The Dodgers, as expected, were again denied the ability to take legal discovery into the other 29 MLB teams after Judge Kevin Gross of the U.S. Bankruptcy Court for the District of Delaware declined late Friday to overturn his prior ruling on the issue. Confirming strong signals he gave following a Oct. 5 hearing, Gross said granting the club's discovery requests would be overly burdensome. "The Court's focus is and shall remain on [the Dodgers] and Mr. McCourt on one hand, and the Commissioner on the other. The discovery [the Dodgers] seek would improperly shift the spotlight to the 29 other teams," Gross wrote in the ruling. "Likewise, the Commissioner's relationship with [the Dodgers], including his refusal to approve the media rights sale, is what's at issue, not what 29 other teams have done and/or have not done, and why the Commissioner approved or rejected their requests. [The Dodgers] either breached or didn't breach the Baseball Agreements -- the actions of other teams do not bear upon the issue." The decision comes in advance of a key evidentiary hearing beginning Oct. 31 in Wilmington which could outline what, if any, future McCourt will have with the Dodgers.

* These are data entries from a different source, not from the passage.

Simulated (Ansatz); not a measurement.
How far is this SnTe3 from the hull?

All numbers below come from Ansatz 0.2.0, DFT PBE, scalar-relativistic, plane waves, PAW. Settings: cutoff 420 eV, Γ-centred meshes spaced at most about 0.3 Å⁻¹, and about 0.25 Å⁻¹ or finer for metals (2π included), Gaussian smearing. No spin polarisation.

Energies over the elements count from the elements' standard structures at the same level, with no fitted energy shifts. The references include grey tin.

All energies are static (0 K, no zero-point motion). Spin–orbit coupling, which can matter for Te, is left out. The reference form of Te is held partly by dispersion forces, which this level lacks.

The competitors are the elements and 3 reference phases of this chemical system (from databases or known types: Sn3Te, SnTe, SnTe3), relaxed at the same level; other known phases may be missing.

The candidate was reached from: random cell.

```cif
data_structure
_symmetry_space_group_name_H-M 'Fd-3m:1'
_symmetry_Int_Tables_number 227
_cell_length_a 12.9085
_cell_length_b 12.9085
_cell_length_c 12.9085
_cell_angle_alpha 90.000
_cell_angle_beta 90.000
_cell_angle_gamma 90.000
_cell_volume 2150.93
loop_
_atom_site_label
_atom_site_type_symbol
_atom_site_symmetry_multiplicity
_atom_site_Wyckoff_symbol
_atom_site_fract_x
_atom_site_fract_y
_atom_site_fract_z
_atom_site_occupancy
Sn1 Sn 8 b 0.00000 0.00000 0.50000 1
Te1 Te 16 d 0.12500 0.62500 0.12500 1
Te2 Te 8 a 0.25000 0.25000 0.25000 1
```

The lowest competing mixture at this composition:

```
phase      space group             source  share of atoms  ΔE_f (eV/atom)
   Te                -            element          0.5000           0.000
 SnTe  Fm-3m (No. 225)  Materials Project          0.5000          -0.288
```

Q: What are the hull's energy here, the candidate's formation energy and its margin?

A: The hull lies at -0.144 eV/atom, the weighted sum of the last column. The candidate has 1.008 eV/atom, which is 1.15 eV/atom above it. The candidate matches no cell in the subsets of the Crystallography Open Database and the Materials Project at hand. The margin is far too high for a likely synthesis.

BLOW TO MCCOURT: The re-confirmed decision Friday represents another significant blow to McCourt, who wanted the other data to more clearly show an alleged pattern of abuse by Commissioner Bud Selig against the Dodgers. But Gross did leave the club a sliver of hope in the decision, saying that should MLB fail to show how the Dodgers have violated league agreements, as the league claims, he may allow "further, limited discovery." MLB is citing numerous violations of league agreements as grounds for its recent motion to expel McCourt from the league and have the team sold. But with Gross more specifically shifting the burden of proof to the league, the Dodgers will continue to argue that they have a plan to exit bankruptcy that is being wrongly blocked by the league.